Earl Jones (investment advisor)

Bertram Earl Jones (born June 24, 1942) is a Canadian unlicensed investment adviser who pleaded guilty to running a Ponzi scheme that CBC News has reported cost his victims "a conservative estimate of about $51.3 million taken between 1982 and 2009".

[4] The Montreal Gazette reported Jones promised modest, steady returns on investment similar to the scheme by American fraudster Bernard Madoff.

[1] Throughout Jones’ career he developed a vast network of professional and financial liaisons, which included lawyers and notaries, mortgage and insurance brokers, and banks.
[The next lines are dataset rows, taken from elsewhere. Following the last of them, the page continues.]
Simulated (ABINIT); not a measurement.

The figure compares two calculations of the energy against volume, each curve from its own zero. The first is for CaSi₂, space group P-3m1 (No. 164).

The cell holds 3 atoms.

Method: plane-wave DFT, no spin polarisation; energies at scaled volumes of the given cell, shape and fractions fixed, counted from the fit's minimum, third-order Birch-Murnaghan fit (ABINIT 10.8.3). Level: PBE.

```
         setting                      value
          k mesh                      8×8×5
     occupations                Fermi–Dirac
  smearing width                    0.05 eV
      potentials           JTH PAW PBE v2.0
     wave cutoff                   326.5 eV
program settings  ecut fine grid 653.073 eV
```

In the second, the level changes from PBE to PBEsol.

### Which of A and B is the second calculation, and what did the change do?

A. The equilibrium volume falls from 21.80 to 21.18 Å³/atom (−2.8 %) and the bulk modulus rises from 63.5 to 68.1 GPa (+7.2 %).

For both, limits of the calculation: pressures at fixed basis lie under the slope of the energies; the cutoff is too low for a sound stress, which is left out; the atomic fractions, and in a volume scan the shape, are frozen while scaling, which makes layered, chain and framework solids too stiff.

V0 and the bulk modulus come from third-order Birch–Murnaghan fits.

While the Crown Prosecutor and Sûreté du Québec investigators could not find sufficient evidence of criminal complicity, pending legal action in the Civil Courts has sought compensation for the victims in the far-reaching fraud.

On July 15, 2010, some of Jones' victims were authorized by a Quebec Superior Court judge to launch a class action suit against his banker, Royal Bank of Canada (RBC).

The suit alleges that RBC enabled and assisted Jones to hijack, then fraudulently transfer, withdraw and misappropriate funds of the joint account held by the former client and her deceased mother.

The Investment Industry Regulatory Organization of Canada is currently conducting an investigation into the issue, which includes the RBC Dominion Securities advisers involved in the case, Jean Pierre Menard and Serge Leclaire.

[18] On August 2, 2010, lawyers representing another former client in a lawsuit in the Quebec Superior Courts against Industrial Alliance Insurance and Financial Services Inc, amended their Motion to Institute Proceedings to include notary Linda Frazer, a longtime associate of Jones.

[19] The suit alleges the Defendants acted with gross imprudence and negligence in the execution of a mortgage loan against the elderly client's home, which she had no knowledge of signing.